In this study, the prediction used classification techniques, which consists in finding a pattern in an uncategorized data group and classify it into a predefined set of classes [6]. The classifiers used were the following: (i) decision trees with the RandomTree algorithm, due to the simplicity of its model, easy interpretation, and speed to classify new data [6, 21, 22]; and (ii) Bayesian technique with the Naïve Bayes algorithm, because of its simplicity and high precision in several domains [1, 21].
2.5 Evaluation and Interpretation of the Predictive Model
In this stage, the predictive models’ performances were evaluated quantitatively. Subsequently, the best model was used to obtain student desertion patterns. The Cross-validation method (10-fold) was used for evaluating the models. For each classification algorithm, the following quality metrics were used [21, 22]: accuracy, error rate, Kappa coefficient, TP rate, FT rate, precision, recall, F1 score, and ROC area. The interpretation of the best model was carried out with the help of an expert using visualization techniques, which facilitate comprehension and discovery of desertion patterns.

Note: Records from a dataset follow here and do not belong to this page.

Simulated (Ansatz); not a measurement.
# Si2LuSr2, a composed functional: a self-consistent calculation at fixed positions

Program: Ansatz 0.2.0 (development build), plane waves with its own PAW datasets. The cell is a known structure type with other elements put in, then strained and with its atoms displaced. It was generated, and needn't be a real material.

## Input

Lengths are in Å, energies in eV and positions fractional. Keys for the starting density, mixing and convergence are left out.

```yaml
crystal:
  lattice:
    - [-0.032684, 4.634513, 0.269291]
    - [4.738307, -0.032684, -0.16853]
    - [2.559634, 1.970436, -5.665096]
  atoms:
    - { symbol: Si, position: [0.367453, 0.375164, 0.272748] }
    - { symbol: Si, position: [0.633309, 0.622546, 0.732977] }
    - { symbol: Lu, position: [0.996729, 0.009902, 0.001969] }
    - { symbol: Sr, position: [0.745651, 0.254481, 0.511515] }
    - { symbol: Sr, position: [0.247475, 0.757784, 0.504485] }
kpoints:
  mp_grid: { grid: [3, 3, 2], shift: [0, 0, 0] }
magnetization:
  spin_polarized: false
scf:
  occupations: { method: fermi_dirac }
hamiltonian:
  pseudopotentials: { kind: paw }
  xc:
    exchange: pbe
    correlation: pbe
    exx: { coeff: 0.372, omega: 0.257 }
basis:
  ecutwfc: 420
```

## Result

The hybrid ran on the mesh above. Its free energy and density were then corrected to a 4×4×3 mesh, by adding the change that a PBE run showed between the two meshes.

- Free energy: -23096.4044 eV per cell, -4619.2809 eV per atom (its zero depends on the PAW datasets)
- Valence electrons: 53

Next, the results obtained in this study are presented.
3 Results and Discussion
3.1 Evaluation of Predictive Models
The overall evaluation of the classification was performed by analyzing a confusion matrix and computing several quality metrics [23], which are shown in Table 2.
The classifier with the greatest accuracy and the lowest error rate turned out to be the RandomTree algorithm. Regarding the Kappa coefficient, both classifiers keep a “Fair” strength of agreement, according to the classification proposed by Landis and Kock [24]. The coefficient Kappa indicates whether the results obtained in the confusion matrix are significantly better than those produced in a random classification [25].
Some specific metrics used in the evaluation of the classifiers are shown in Table 3. It is noted that similar values were obtained for both classifiers, except for the ROC area, where it was lower for the RandomTree. This discrepancy RandomTree having greater accuracy but a lower ROC area than Naïve Bayes, may be due to an imbalanced dataset [26, 27], i.e. a disparity in the frequencies of the observed classes. This is detailed later.
Table 4 shows the confusion matrices generated by both RandomTree and Naive Bayes algorithms, respectively.
For the RandomTree classifier, 12318 instances were correctly classified and 3022 incorrectly. The results of the errors are the following:
-
This classifier attempted to classify 290 examples of the class status = YES. Of these, 41 instances were correctly classified and 249 incorrectly classified as class status = NO.
-
It tried to classify 12330 examples of the class status = NO. Of these, 12277 instances were correctly classified and 53 incorrectly classified as class status = YES.
For the Naive Bayes classifier, 12310 instances were correctly classified and 310 incorrectly. The results of the errors are the following:
-
This classifier attempted to classify 290 examples of the class status = YES. Of these, 46 were correctly classified and 244 incorrectly classified as class status = NO.
-
It tried to classify 12330 examples of the class status = NO. Of these, 12264 were correctly classified and 66 incorrectly classified as class status = YES.
Notably within the confusion matrices of both classifiers (Table 4), the cases for the number of negative examples NO (12330, 97.7%) is much higher than the positive examples YES (290, 2.3%), i.e. it is dealing with imbalanced dataset as mentioned before, than most supervised learning methods will skew the predicted probabilities, tending to predict the abundant class more often. In this case, the goodness of a classifier is best approximated using the F1 score metric, which can be interpreted as a weighted average of the precision and recall values [21, 28].
In this way, considering F1 score metric (Table 3), both classifiers keep similar performances. However, RandomTree provides a set of decision rules (representation equivalent to the decision tree) that facilitates the processing and interpretation of the predictive model [3]. Therefore, it was chosen in this study for pattern discovery in students’ desertion. The decision rules generated by this model can be seen online in Appendix 1 from https://bit.ly/2Mmy9a7. In contrast, the Naïve Bayes algorithm does not generate a model but rather it performs the classification just at the requested time.
3.2 Detection of Student Desertion Patterns
After selecting the best predictive model (tree and decision rules), the exploration and interpretation of the tree was completed from the root toward the leaves (class attribute) labeled with status = YES [22]. This led to the following student desertion patterns being identified:
-
a.
Older married women studying arts-related careers with a low average.
-
b.
Older married men residing in Imbabura and maintaining a low average.
-
c.
Younger married mestizo people who study in blended modality and live outside Imbabura.
-
d.
Single, indigenous people, regardless of their sex, do not reside in Imbabura and keep a medium or low average.
-
e.
Women in free union who study in the classroom-based modality with a medium or low average.
-
f.
People of Colombian nationality.
-
g.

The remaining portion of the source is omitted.